Felicity Kendal was born in Olton, Warwickshire (now West Midlands), England, in 1946, and is the younger sister of Jennifer Kendal and the daughter of Geoffrey and Laura Kendal. Her father was an English actor-manager who made his living leading a repertory company on tours of India after the Second World War. They performed Shakespeare before royalty one day, and in rough rural villages the next.[1] Her father had adopted his birthplace of Kendal, then Westmorland now Cumbria, as his stage name, his original surname being Bragg. Felicity Kendal was educated at six convents in India.

Career

Kendal made her stage debut aged 9 months, when she was carried on stage as a changeling boy in A Midsummer Night's Dream. Later she started her career proper at the age of nineteen and starred in the Merchant Ivory film, Shakespeare Wallah (1965), loosely based on her family's real-life experience. At eighteen, Kendal returned to Britain against her father's wishes, where she found that her film appearance was not a passport to immediate success. She made her London stage debut in Minor Murder (1967), and went on to star in a number of well regarded plays, including several by Sir Tom Stoppard. [2]

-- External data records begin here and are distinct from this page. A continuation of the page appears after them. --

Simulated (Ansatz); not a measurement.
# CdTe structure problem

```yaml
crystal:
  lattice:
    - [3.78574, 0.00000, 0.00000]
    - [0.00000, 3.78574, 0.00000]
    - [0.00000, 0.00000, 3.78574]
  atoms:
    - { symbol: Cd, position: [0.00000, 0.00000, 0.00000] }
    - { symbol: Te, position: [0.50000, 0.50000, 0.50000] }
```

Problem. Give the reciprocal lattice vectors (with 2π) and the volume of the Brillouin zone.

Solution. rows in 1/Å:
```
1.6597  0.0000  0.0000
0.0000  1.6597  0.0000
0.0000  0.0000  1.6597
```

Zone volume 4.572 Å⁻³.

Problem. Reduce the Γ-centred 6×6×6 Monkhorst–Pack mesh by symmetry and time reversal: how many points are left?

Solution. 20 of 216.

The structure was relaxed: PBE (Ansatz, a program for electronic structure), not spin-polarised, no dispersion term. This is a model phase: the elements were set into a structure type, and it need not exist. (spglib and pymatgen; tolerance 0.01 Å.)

In 1975, she got her big break in television with the The Good Life sitcom. At the time of the first series she was also to be seen in a very different dramatic role, that of Queen Victoria's eldest daughter 'Vicky' in Edward the Seventh.

After The Good Life ended in 1978, she starred in several other BBC sitcoms, including Solo, The Mistress and Honey for Tea, none of which achieved the success of The Good Life. Despite this, she maintained her popularity.

Kendal's stage career blossomed during the 1980s and 1990s. She formed a close professional association with Sir Tom Stoppard, starring in the first productions of many of his plays, including The Real Thing (1982), Hapgood (1988), Arcadia (1993), and Indian Ink (1995). From January to August 2002, Kendal starred as Flora in Charlotte Jones's play Humble Boy at the Gielgud Theatre, and from November 2006 to February 2007, she starred in the West End play Amy's View by David Hare.

Her most recent TV work is the ITV murder mystery series Rosemary & Thyme, in which she plays gardener Rosemary Boxer, who, together with colleague and ex-policewoman Laura Thyme (Pam Ferris), solve mysteries near their various workplaces as landscape gardeners.

In 2008, she appeared in Doctor Who alongside David Tennant and Catherine Tate. The episode is entitled "The Unicorn and the Wasp".

From February to June 2008, she appeared in London's West End in a revival of Noel Coward's play The Vortex.

In 2009 she appeared in the plays The Last Cigarette and Mrs Warren's Profession.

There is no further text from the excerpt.